The combined worth of China's richest 40 jumped nearly 50% from last year to $38 billion. The minimum fortune to gain entry to the exclusive club: $514 million.

Topping the list is electrical appliance king Wong Kwong Yu, 37, whose worth is estimated at $2.3 billion. That's 4% of the value of the world's richest man, Microsoft co-founder Bill Gates.

China's recent surge in mega-wealth is "comparable to the U.S. at the end of the 19th century, when you had the Rockefellers and Carnegies," says Rupert Hoogewerf, CEO of Hurun Report, a rival list of the rich.

The late Chinese leader Deng Xiaoping paved the way for today's billionaires in the 1980s, when he freed the economy from the straitjacket of central planning imposed by Mao Zedong, the revolutionary founder of the People's Republic of China.

The percent of households with large fortunes in a country of 1.3 billion is still tiny. Los Angeles County has 263,000 millionaire households, about the same number as all of China, according to an April 2006 survey by the research firm TNS Financial Services.

The prospect of many more millionaires in coming years has lured representatives of companies that peddle high-end goods to Shanghai this week for China's Luxury Summit. They are talking about how to cash in on China's burgeoning wealth.

Tom Murry, president of New York-based Calvin Klein, says on his first visit to China in 1974 that he saw "dirt roads and everybody wearing the same clothes."

Today, Calvin Klein has 43 stores in China. In March, it plans to open its first Calvin Klein Collection luxury store in Beijing. China, Murry says, has undergone "a radical change, the biggest transformation in any country I've ever observed."

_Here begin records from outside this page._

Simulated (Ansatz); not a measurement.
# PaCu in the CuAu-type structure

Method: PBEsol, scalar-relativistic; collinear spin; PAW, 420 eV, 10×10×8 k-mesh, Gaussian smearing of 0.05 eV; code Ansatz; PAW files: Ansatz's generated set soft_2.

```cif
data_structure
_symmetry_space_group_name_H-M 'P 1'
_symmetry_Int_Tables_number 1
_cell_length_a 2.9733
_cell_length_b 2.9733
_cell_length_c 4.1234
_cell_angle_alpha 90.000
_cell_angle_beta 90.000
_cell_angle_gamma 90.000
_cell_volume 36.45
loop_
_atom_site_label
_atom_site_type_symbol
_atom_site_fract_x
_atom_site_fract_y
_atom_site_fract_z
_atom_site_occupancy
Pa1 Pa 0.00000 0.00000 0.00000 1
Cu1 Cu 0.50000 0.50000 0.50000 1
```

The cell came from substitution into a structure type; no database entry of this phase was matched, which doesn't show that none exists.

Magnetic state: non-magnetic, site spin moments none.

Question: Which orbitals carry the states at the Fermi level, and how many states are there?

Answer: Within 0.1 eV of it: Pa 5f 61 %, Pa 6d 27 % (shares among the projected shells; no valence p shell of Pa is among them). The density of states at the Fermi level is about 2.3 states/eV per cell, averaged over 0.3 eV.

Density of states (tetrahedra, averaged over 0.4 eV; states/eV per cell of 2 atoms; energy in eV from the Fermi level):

Bill Hutchinson, general manager of Simpson Marine, a yacht dealer based in Hong Kong, agrees. "The wealth and speed of growth in China is staggering," says Hutchinson, who predicts boat sales will soon rival those in the USA. "The lure of China's riches are profound for all the luxury goods purveyors. We're like chickens sitting on an egg. When it hatches, it's going to be a big chicken."